Catenary

... Another way to trace the searched parabola on a wall is as follows. Let us plant two nails in the wall at the same height above the horizon at a distance from each other, which is double the width of the rectangle, where we want to inscribe the parabola. Hang to the nails the ends of a thin chain of a length such that its lowest point is at a distance from the level of the nails equal to the height of the rectangle. The hung chain takes the form of a parabola, so that, marking the points on the wall through the links in the chain, we obtain the trace of a parable, which is bisected by the perpen­dic­ular line segment that passes between the two nails in its midpoint.

Galileo Galilei “Conver­sa­tions and math­e­mat­ical proofs.” 1638.

But the scien­tist was wrong. Between the parabola and the line drawn by means of the hung chain there is a small differ­ence. Just half a century after John Bernoulli, Chris­tiaan Huygens and Gottfried Leibniz found the equa­tion of the “cate­nary”. In it a para­meter appears, whose change allows to get different curves, corre­sponding to chains more or less stretched between two points. The name “cate­nary” was invented by Huygens.
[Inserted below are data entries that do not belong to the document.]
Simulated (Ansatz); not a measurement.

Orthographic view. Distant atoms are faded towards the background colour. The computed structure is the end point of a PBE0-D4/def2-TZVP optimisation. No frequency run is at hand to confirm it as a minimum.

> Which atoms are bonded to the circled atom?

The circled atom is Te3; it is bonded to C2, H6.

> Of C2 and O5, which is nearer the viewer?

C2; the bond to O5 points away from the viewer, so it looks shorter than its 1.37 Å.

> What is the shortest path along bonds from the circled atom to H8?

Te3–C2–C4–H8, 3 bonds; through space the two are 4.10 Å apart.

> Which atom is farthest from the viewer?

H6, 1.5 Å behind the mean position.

Along this line not only runs a chain hanging, but any smooth rope, suspended between two points, subject to gravity. You might look at this line, for example, visiting a museum.

But now let us turn our picture upside down.

If we select a special value of the para­meter in the equa­tion, then the centre of the square, which runs without slith­ering along the arc of a cate­nary, will move along a straight line!

We trace the trajec­tory of one of the corners of the square. This curve never crosses the line and, there­fore, a cart that moves on square wheels can exist! In addi­tion, the distance between the axles of the cart is not neces­sarily a multiple of the length of a bump of the cate­nary line, since the wheels may be in different phases of rota­tion.

So we have learned to move on square wheels. But we will find that we can also go on wheels that have the shape of any regular polygon. Only, the road cannot be flat, but it will take the form of a series of cate­naries, with the value of the para­meter chosen according to the number of polygon’s sides. The more the polygon, increasing the number of sides, approaches a circle, the more the corre­sponding value of the para­meter decreases, and the more the stretch of road, needed to make a full turn of the wheel approaches a segment with the length of the circle. This is the evolu­tion of the wheel, which, unlike the regular poly­gons, which can only roll on a cate­nary, may be rolled on a plane and can change direc­tion.

Observe a soap film between two circles, placed on two parallel planes. The soap film is an extra­or­di­nary object: it is extremely light, so that its internal forces are much stronger than gravity, and by conse­quence the film always takes the form of a surface that has the minimum area among all surfaces with the same boundary condi­tions.

Which shape the film, suspended between the two circles, will take? It turns out that it will take the form of a surface obtained by rotating a cate­nary! If we change the distance between the levels where the circles are located, also the surface will change, but its profile will always be that of a cate­nary of a fixed length, suspended from two poles of corre­sponding height placed at the corre­sponding distance. All this was proved by Leon­hard Euler in the work “Method to find curved lines with prop­er­ties of maximum or minimum” of 1744. He called this surface catenoid (from the Latin catena, chain, and the Greek eidos, appear­ance).